Attosecond physics is a burgeoning field in which researchers use ultrashort optical pulses to excite atoms and molecules and follow the electron dynamics. Driving atoms with longer-duration pulse sequences can generate trains of attosecond pulses, but what workers in this field really need are isolated attosecond pulses. However, the technologies for slicing out single pulses can be complex and difficult to implement. Now, Ximao Feng and colleagues at Kansas State University, US, report in Physical Review Letters a relatively straightforward procedure for producing single pulses as short as 148 attoseconds.

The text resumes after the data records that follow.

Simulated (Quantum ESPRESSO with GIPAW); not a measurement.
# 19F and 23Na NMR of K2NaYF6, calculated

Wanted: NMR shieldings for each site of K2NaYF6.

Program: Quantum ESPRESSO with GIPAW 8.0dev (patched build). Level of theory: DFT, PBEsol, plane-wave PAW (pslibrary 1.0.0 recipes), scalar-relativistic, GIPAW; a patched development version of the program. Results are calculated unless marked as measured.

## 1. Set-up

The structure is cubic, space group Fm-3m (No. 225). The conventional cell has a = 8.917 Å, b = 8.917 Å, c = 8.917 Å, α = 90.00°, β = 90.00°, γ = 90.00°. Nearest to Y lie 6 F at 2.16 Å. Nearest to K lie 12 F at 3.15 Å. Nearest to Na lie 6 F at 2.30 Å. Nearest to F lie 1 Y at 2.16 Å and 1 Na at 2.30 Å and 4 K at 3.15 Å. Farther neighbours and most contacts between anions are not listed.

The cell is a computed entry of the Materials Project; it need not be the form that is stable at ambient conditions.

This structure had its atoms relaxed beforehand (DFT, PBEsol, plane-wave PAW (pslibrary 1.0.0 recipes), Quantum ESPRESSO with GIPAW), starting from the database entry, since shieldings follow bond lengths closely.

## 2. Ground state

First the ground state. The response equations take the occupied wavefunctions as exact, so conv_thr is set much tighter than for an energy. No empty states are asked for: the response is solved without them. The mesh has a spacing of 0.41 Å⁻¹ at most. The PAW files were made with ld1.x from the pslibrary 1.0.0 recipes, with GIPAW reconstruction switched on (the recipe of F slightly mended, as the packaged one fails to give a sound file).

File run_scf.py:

Existing methods to pick a single pulse from a pulse train, a technique called “gating,” rely on controlling the light’s amplitude or polarization. Feng et al. have improved upon previous efforts in which two-color gating (interference of the driving laser frequency plus its second harmonic) and polarization gating (two counterrotating circularly polarized pulses that only drive attosecond pulse generation when they form a linear polarization) create a single pulse. The downside of these methods was that they put stringent limits on how long the driving pulses could be. By using elliptically polarized pulses, Feng et al. have been able to relax the requirements so that longer driving pulses, which are much easier to create in the lab, can be used. Moreover, the generated ultrashort pulses can have much higher energies, placing them in the realm of strongly nonlinear attosecond physics
Isolated attosecond pulses are powerful tools for exploring electron dynamics in matter. So far, such extreme ultraviolet pulses have only been generated using high power, few-cycle lasers, which are very difficult to construct and operate. We propose and demonstrate a technique called generalized double optical gating for generating isolated attosecond pulses with 20 fs lasers from a hollow-core fiber and 28 fs lasers directly from an amplifier. These pulses, generated from argon gas, are measured to be 260 and 148 as by reconstructing the streaked photoelectron spectrograms. This scheme, with a relaxed requirement on laser pulse duration, makes attophysics more accessible to many laboratories that are capable of producing such multicycle laser pulses.